Friday, 23 January 2009

The Friend Trail - Where to Start?

I met D just over a year and a half ago and they've been the happiest I've had in I don't know how long and long may it continue. We have a lovely flat (although it's a bitch to keep warm!), we have those gorgeous regular evenings in with a film snuggled up on the sofa with a glass of red wine and popcorn. We go to bed, 99.9% of the time together when D isn't working away from home. D goes out with the boys on a Saturday afternoon to watch the footie with his pals and have a few pints. I think this is fantastic. I just wish I had a few friends of my own!

To fill you in, I moved to Scotland in 2005 when I was still married. Prior to that we had lived in London for five years - I'd had a very good job in the City and had friends that I could go out with at the weekend for a drink or dancing. The Psycho is from Scotland originally and when he stated that we would be moving back I saw no reason to challenge him (stupidly!) as he was my husband. I know, this is a very old fashioned view, but you have no clue what sort of relationship I was in. I knew it would move me away from all my family, friends, a job I loved, but I felt that he was my husband and I should at least give it a go. So, we moved. My wonderful job in London translated into nothing up here as the job was so unique and the skills were not easily transferable. I ended up in a succession of dead-end admin jobs that I loathed as I could only find temporary work. I was never in one place long enough to make friends and The Psycho wanted me home pretty much straight from work. I had gone from London's lively metropolitan city, to a town in Scotland that was claustraphobic and made me feel uneasy. The Psycho had his football. I had knitting in front of a range of repeats on TV.

So, when I met Del, I didn't have girlfriends I could call up for a drink or a coffee. I had also moved town so it was in effect a clean start. I met his friends really early on and they're all wonderful - people I could spend time with although they are slightly younger than us. Turns out that even this is complicated and not as straight forward as it sounds. I was starting to think that maybe I would be welcomed into the female circle (as you would sort of expect) as they seemed nice. D's best friend is engaged to one of the girls in the group. Her best friend is D's ex. Shouldn't really have been an issue as D and his ex split six months prior to me meeting him. Ooooh, how wrong was I? A year and a half on I'm still unwelcome in the girls circle because of this fact. We don't get invited out to parties or get togethers where she is. Now, we're not talking about teenagers here, we're talking of girls of about 25-26. I could kinda see the point if I'd been involved in the intial break up, but it has nothing to do with me.

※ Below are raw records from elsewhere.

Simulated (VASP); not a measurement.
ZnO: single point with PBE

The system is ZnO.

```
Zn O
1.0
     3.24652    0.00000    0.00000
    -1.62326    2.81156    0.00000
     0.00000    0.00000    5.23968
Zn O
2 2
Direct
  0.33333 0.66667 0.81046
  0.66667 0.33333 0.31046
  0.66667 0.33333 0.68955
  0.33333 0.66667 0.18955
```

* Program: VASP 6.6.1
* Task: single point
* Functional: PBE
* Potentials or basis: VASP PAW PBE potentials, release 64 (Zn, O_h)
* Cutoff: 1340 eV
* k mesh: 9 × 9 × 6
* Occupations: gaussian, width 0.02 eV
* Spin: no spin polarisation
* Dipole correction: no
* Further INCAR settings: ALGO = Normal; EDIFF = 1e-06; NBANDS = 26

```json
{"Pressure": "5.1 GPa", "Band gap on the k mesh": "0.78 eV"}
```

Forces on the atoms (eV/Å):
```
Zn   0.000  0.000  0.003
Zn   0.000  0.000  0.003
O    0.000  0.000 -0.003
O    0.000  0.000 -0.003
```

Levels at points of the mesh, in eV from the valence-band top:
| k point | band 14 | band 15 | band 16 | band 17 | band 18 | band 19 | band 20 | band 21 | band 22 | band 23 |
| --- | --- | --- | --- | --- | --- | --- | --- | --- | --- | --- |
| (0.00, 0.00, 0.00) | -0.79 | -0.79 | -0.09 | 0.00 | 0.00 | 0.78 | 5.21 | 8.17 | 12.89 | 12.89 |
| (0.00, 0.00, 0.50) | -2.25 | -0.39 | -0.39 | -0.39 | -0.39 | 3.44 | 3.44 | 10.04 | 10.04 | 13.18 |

I joined the local book group at Waterstones, but this was full mainly of middle aged people or pensioners. I don't feel able to go for a drink on my own to a bar - I tried and failed. This is really frustrating. London was different as friendships seem to come about so easily. I even joined an online group of women who were looking for the same things as I was - turns out they're all middle aged as well. I'm not ready to make middle aged friends and I know how callous this sounds, but I still like to go dancing, I like to go out and get drunk occassionally, I like to be spontaneous and do childish things.

So, the big question is, how does a girl make friends in a new town? All suggestions gratefully welcomed, seriously!